As the Black Caps make a winning start to the T20 World Cup, Julia Hollingsworth remembers the time she lost big in a meeting with Dan Vettori.
A year ago, I met cricketing legend and part-time heartthrob Daniel Vettori.
It was the height of Cricket World Cup fever. The weather was unseasonably hot, and everyone was suddenly a hardcore cricket fan. It had never been cooler to express an interest in the game that was usually only followed by massive nerds and my dad.
The Black Caps were smashing sixes, but I was also on a bit of a winning streak. The World Cup gave me a great new excuse to bring up my proudest sporting achievement: being awarded best bowler of the season when I was 11 years old, when my dad may or may not have been my coach. I liked to drop the fact so people would know I hadn’t always been Julia, messily-dressed unathletic reporter who eschews exercise, but once had Real Potential.
Quickly I, a non-cricket lover who had once pretended to be asleep and/or deathly ill to avoid my team’s Saturday morning cricket matches, became sucked into the excitement sweeping the nation. I was so caught up that I asked for a day off to attend the excruciatingly close New Zealand vs South Africa semi-final at Eden Park, which I would later describe as “more intense than driving in Wellington” (I was a learner driver). It wasn’t the sort of phrasing you’d hear on the news or anything, but it was very accurate.
The next day, I was waiting for a verdict at the High Court in Auckland. My reporter friend quizzed me on the previous night’s game, as if assessing whether I could now be allowed into the fold of True Cricket Fans. Who was at the crease when Grant Elliot scored those winning runs, he asked. “Vettori,” I responded. “Nathan Vettori”.
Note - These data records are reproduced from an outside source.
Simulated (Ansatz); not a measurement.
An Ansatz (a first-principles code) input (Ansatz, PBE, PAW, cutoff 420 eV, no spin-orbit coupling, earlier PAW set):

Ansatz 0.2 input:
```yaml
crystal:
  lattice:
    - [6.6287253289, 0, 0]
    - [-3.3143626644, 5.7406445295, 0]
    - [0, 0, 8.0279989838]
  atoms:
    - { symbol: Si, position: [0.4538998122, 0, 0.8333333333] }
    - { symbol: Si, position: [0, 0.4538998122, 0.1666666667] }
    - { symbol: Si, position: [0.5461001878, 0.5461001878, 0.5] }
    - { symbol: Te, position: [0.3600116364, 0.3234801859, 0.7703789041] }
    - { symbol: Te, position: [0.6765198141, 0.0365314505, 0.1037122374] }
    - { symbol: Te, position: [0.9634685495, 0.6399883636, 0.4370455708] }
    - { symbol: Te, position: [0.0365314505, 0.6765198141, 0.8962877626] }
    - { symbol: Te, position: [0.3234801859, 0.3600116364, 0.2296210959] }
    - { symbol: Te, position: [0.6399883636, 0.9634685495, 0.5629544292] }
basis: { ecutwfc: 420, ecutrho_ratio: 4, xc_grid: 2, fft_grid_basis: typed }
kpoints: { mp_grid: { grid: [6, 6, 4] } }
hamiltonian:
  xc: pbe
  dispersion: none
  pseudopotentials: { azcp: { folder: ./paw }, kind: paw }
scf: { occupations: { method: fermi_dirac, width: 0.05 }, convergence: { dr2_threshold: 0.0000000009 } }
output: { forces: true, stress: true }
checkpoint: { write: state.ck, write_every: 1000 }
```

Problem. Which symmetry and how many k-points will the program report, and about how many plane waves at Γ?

His name is not Nathan Vettori. Or, my second guess: Chris Vettori. His name, as it turns out, is Daniel Vettori. I felt my cricket credentials, carefully built up over at least a week of cricket-related chat, slipping away fast. I had been found out as the fake cricket enthusiast I was. I would need to tread more carefully during these conversations from now on.
Later that day, as the jury took a break, my reporter friends and I wandered off for lunch. As we were passing Auckland hotel The Pullman, we saw a familiar face. Just Daniel Vettori, the man who was at least 40 per cent responsible for New Zealand’s victory over South Africa the night before.
“Go up to him,” my friends encouraged, a part of them definitely hoping I would inadvertently call him “Nathan Vettori” to his face. I paused. Was I really worthy of talking to cricketing legend Daniel Vettori, who I had forgotten the name of only hours earlier? Had I really gone from interviewing people at legitimate press conferences to fan-girling over reasonably attractive sports players as they attempted to get on their team bus?
Yes. Yes I had.
Daniel Vettori was a lot better looking up close than I’d expected during my 20 years of vaguely following the Black Caps. His light brown hair had a slight wave, his glasses were really working for him, and he wouldn’t have looked out of place at Golden Dawn. But there was no time for a burgeoning crush – if anything was going to destroy our prospects of a romantic future, this horrible fangirl encounter would.
I can’t remember what I said to Daniel Vettori now, and frankly, I am relieved that our limited conversation is lost to the mists of time. I say “conversation”, but I can’t remember Daniel Vettori forming any actual words during our encounter. Somehow, he resignedly agreed to taking a picture, but in a way that you could tell he really just wanted to get on the bus and away from terrifying, sweaty, entitled fans like me.
Suddenly I had far too many belongings in my arms. The coat I was holding flopped about, threatening to fall on the ground as I struggled to get into photo-taking position. I was wearing wool on a sunny day and I felt my sweaty wee face burning up. Had I even showered that morning? I fiddled with my phone, accidentally opening the calculator app instead of the camera. Daniel Vettori, the most famous man I have ever shared a selfie with, said nothing, his agitation palpable.
A terrible thought entered my mind: Daniel Vettori didn’t think I was a cool chill babe who happened to want to take a selfie with him. We weren’t going to swap numbers after this and message each other witty cricket jokes. To this dreamy sporting star, I was of the same ilk as the school children and middle-aged women who came up to him in the supermarket and thanked him for what he’d done for the country. I was the type of person who’d bug Michael Galvin in Farro Fresh, the type of person who’d snap a pic of Lorde when she was eating ramen. I was the worst.
We only snapped one terrible photo but I was far too ashamed to ask for another. Daniel Vettori walked off in relief. We had shared a moment, but it was fair to say Daniel Vettori hated every second of it.